Microsoft has unveiled its long-anticipated Regent Street store, marking its first flagship location in Europe. How does it stand up against tech titan Apple’s store just around the corner? John Ryan reports.

“This is the missing piece for us.” The words of Cindy Rose, UK CEO of Microsoft, do much to tell the story of the tech giant’s tardiness when it comes to having a physical presence on the high street in Europe.

Now that gap has been filled and Europe’s first Microsoft flagship has opened today on Oxford Circus, occupying the site of the former Benetton store that traded in the same building from 1995-2017.

This is a three-floor 21,932 sq ft affair, with two levels for shoppers and the top floor set aside for businesses and those wanting to discuss how they might incorporate Microsoft software and processes into their enterprises.

As such it does what others in the sector (for which read Samsung and Apple) do, offering an environment that purports to provide an ‘experience’ for those walking through its doors and to avoid the sense that it is just about shifting hi-tech hardware.

The store’s senior manager John Carter says: “This is more than a store, it’s a destination, right in the heart of London. Our store associates aim to be trusted advisors, providing unrivalled local tech support for businesses, learning institutions and individuals. We want to give people amazing technology experiences and learning opportunities.”

The Microsoft experience

Entering the Microsoft store, the first thing that the visitor will probably notice are the walls. On the ground floor, many of these take the form of screens on which moving content appears and disappears with an emphasis in this store on making the link with London.

This is actually similar to the Apple flagship that is just around the corner on Regent Street, although the images are static there.

Screens in the Microsoft store

Screens in the Microsoft store

The net effect, however, is the same: this is brightly coloured wallpaper with graphics that look like the sort of thing produced by an agency filled with millennial graphic designers.
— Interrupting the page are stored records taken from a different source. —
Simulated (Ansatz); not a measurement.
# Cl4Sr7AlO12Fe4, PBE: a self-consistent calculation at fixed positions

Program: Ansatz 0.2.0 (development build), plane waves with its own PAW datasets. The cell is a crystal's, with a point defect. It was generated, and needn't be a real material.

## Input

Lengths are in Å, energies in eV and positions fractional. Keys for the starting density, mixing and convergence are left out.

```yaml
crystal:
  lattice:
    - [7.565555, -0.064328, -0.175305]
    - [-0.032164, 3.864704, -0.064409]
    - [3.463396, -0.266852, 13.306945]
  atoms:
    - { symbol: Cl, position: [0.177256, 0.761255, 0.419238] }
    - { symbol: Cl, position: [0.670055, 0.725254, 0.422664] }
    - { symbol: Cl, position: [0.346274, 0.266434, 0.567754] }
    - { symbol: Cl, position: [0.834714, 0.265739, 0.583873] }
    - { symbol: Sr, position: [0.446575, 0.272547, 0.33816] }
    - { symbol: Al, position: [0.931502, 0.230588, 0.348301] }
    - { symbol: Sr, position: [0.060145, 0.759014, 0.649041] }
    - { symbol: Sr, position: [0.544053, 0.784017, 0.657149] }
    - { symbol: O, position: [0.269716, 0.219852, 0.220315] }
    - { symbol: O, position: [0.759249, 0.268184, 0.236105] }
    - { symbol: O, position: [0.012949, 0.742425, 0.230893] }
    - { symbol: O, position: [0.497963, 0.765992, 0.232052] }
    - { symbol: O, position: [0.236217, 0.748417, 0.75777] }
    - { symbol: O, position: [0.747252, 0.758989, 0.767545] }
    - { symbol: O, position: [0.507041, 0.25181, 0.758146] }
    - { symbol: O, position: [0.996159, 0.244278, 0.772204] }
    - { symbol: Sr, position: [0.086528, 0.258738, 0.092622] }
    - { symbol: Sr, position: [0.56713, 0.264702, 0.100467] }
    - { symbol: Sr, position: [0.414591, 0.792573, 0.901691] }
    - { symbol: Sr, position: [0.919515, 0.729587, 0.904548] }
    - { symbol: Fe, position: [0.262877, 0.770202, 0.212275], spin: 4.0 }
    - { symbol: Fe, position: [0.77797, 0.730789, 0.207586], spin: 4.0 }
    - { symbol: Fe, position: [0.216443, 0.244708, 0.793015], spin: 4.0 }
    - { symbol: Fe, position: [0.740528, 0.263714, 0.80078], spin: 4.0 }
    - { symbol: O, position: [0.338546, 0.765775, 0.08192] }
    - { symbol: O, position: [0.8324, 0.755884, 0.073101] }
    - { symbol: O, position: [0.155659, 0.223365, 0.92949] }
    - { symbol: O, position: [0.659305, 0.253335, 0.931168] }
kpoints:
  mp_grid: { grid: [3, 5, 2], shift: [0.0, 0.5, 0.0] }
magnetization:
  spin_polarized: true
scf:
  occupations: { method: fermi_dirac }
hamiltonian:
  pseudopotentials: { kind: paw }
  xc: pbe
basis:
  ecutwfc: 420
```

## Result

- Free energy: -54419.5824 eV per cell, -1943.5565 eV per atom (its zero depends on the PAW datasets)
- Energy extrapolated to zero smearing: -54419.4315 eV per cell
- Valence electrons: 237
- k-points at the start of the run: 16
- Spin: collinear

Then there are the mid-shop display tables. Like Apple, these are slick pieces of joinery, the only difference being that the tops are black instead of natural wood.

The ground floor tables are home to a range of laptops and a few pieces of AR trickery. One of these is a small, white architect’s model of the Oxford Circus area which, providing the appropriate app is downloaded, allows the curious to view full-colour images of the locale on a mobile device.

It’s a ground floor that does bear some comparison to the Apple store, but what is truly different?

On the right track

A stroll over to the far corner of the floor where a McLaren sports car is mounted on a low platform gives an answer.

This car can be driven. The potential racing driver sees another screen through the simulator’s windscreen and can then race it around the Forza Motorsport track with the vehicle tilting and making the appropriate noises as it does so.

McLaren Hypercar

Boy racers and X-Box fans will approve and the whole experience is actually directed by a games console, concealed behind the machine’s fuel cap.

Here the difference between this store and an Apple emporium makes itself more obvious. Microsoft is the developer and owner of X-Box and it uses this to this to put an in-store gap between itself and its rivals. It’s a feature that is more fully developed on the first floor.

The X-Box experience

Walking up the almost entirely Apple-like wooden spiral staircase, the shoppers arrive at a first floor that divides into three.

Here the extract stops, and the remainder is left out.